We have so many questions, be it on co-operative housing, be it on inclusionary zoning, be it on any number of issues. This bill has been months and months—years. It’s been years in the making. It’s been years since this bill has been updated in all of its forms.
I just don’t understand. I hope by now the government members of the committee have realized how simple it would have been to extend the deadline for a day, to have the minister appear for a short period of time, and we could have moved on. We could have been halfway through, for God’s sake. Instead, here we are, just short of having to take a break in a few minutes, and then what happens?
I’m at the Chair’s disposal. I’m willing to work all night; I’m not afraid of work. If we can go past the appointed hour, that’s fine with me.
The Chair (Mr. Peter Tabuns): At 6, it’s over.
Mr. Percy Hatfield: It’s over at 6. So I guess we then have no decisions from the committee and the committee can’t meet next week to discuss these things. Is that what you’re saying?
The Chair (Mr. Peter Tabuns): The committee will meet next week at its regular time. Please continue.
The Chair (Mr. Peter Tabuns): Colleagues, Mr. Hatfield has the floor. Mr. Hatfield, if you’ll speak to the amendment, I would appreciate it.
Mr. Percy Hatfield: Thank you. I am speaking to the amendment. It’s a very important piece of legislation; I agree with the member from Beaches–East York. That’s why we so want to speak to the minister about his very important piece of legislation. That’s why we have questions for the minister on his very important piece of legislation. That is why we wanted a longer extension period so that people around the province would find out about the bill.
Mr. Arthur Potts: That’s why you guys aren’t ready to govern. It’s easy.
Mr. Percy Hatfield: Yes, we’ll have that discussion another day. We won’t be baited into any kind of a thing as we’re trying to talk about the minister appearing before a committee and we’re being—well, I—
Mr. Arthur Potts: Oh, you’re just filibustering. Call a spade a spade.
The Chair (Mr. Peter Tabuns): Okay—
Mr. Percy Hatfield: Chair, I would like to continue, but I understand that the member from Beaches–East York would rather I not.
The Chair (Mr. Peter Tabuns): Can I say, colleagues, that Mr. Hatfield still has the floor. He has up to another 10 minutes. Mr. Hatfield, just to caution, I’m taking notes. To the extent that you’re repetitive, you’ll be cut off.
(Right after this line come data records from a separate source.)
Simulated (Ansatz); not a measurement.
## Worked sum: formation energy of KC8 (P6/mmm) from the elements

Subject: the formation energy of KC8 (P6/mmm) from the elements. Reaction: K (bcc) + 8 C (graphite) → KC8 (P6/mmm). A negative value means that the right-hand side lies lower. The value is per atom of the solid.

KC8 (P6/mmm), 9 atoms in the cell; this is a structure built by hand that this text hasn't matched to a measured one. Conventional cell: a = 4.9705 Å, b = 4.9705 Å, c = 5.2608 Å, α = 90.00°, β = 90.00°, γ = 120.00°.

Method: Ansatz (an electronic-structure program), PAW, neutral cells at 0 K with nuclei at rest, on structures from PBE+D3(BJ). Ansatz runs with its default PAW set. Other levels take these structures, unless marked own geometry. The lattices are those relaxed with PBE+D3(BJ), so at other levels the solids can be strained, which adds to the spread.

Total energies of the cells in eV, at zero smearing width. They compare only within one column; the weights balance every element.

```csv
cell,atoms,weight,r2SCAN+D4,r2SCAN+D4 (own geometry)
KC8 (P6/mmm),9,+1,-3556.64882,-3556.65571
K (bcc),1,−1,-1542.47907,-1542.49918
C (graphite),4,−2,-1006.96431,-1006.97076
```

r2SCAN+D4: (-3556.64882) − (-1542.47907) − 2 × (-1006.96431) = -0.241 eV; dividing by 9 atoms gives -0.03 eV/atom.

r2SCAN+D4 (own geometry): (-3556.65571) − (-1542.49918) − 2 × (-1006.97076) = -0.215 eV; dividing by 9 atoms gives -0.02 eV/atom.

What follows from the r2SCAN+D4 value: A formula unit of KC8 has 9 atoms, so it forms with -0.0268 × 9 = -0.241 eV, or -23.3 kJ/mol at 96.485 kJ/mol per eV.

Mr. Percy Hatfield: Thank you, Chair. I appreciate that and I appreciate the warning. If I get repetitive, if you could just haul me right back in. This is—I can’t state it enough, and I agree completely with the member from Beaches–East York—a very important piece of legislation. We have to get it right. The member knows that and the member respects the role of opposition—well, he should. And the member should know that if the minister were here and if the minister were willing to give us a bit of his very valuable time to talk about his very valuable piece of legislation, we would have some—I would guess, Chair—very valuable answers to some very valuable questions.
Inquiring minds want to know, for example, why the inclusionary zoning aspect of the bill—Speaker, inclusionary zoning, as you know, and the minister if he was here could tell you, is there to help people who need affordable housing find it. In a market like Toronto—what is the waiting list in Ontario for affordable housing? How many hundreds of thousands of people across this province are on a waiting list for affordable housing? How many of the affordable housing units, I would like to ask the minister, is he aware of that need repair? The minister would know—it has been in all the local papers in his riding—that if they don’t start putting money into renovations and repair of the affordable housing units, the rate is going to be even worse—the rate of vacancies, of unemployment.
Mr. Arthur Potts: Ask those questions at estimates, Percy. Come on.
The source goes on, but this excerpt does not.